Harald T. Alvestrand writes:
I have written up a draft of a draft, showing what I feel that
a "Content-language" header should look like.
Looks good as a draft of a draft.
Ready, set - COMMENT!
Here are mine:
Language tag for MIME body parts
<blabla goes here>
Some text should be included here about what kinds of language
information the Content-Language: field is intended for,
perhaps something like this:
-- By "language" in this document is meant only natural
languages, like Norwegian, and artificial langauges designed
to substitute natural languages, like Esperanto. E.g. so-
called programming languages are not covered.

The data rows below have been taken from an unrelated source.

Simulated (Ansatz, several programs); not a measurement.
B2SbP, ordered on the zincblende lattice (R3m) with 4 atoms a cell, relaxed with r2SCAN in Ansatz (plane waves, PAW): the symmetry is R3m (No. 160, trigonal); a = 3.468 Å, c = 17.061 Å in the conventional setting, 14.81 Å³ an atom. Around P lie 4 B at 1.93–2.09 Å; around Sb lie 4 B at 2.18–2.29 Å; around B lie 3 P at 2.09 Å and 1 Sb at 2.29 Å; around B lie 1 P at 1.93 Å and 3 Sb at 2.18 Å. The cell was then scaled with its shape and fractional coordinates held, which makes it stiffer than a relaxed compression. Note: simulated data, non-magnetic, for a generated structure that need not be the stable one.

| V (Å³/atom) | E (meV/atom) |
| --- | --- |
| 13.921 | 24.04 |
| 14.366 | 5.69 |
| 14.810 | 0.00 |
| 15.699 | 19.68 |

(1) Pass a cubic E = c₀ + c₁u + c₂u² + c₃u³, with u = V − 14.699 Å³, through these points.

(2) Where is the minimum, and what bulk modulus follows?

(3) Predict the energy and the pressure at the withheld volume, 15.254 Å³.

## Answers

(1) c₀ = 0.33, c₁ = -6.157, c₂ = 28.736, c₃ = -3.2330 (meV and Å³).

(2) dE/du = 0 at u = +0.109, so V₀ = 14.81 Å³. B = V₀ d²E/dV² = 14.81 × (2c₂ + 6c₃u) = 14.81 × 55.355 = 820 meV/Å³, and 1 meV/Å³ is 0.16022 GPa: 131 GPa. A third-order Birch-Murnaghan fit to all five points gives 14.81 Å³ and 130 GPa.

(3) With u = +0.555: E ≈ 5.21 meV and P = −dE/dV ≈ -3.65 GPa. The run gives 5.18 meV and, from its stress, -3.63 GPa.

-- Both languages that have a written form and languages that
are only spoken can be indicated by the Content-Language:
header field. (The latter case may be relevant for
Audio/Basic body parts.) It can be used for both living
languages and dead languages.
-- Language groups, individual languages and dialects of
languages can be indicated in this scheme, which doesn't in
itself force the adoption of any specific position regarding
e.g. if Chinese is one language or a group of related
This document describes a Content-Language: header for use with body
parts of MIME.
I suppose a new Content-Language: header field is preferred to a
new "content-language=" parameter in the Content-Type: header,
because language information may be relevant to many different
content-types. As I understand it, each content-type has its own
name space for parameters and a parameter to a content-type C1
with the same name as a parameter to a content-type C2 may have
totally unrelated semantics. (RFC 1521 says, on one hand:
... The set of meaningful
parameters differs for the different types. In particular, there are
NO globally-meaningful parameters that apply to all content-types.
and on the other:
most parameters make sense only with certain content-types, others
are "global" in the sense that they might apply to any subtype. For
example, the "boundary" parameter makes sense only for the
"multipart" content-type, but the "charset" parameter might make
sense with several content-types.
I suppose this doesn't exclude using "charset" with some other
semantics than the usual in the definition of some new
Perhaps we should then also have a Content-Filename-Suggestion:
header for those many cases where it's appropriate to save the
body of a body-part in a file? And a Header-Filename-Suggestion:
for saving the header of the body-part?
It also describes a new parameter to the Multipart/Alternative type,
to aid in the usage of the Content-Language: header.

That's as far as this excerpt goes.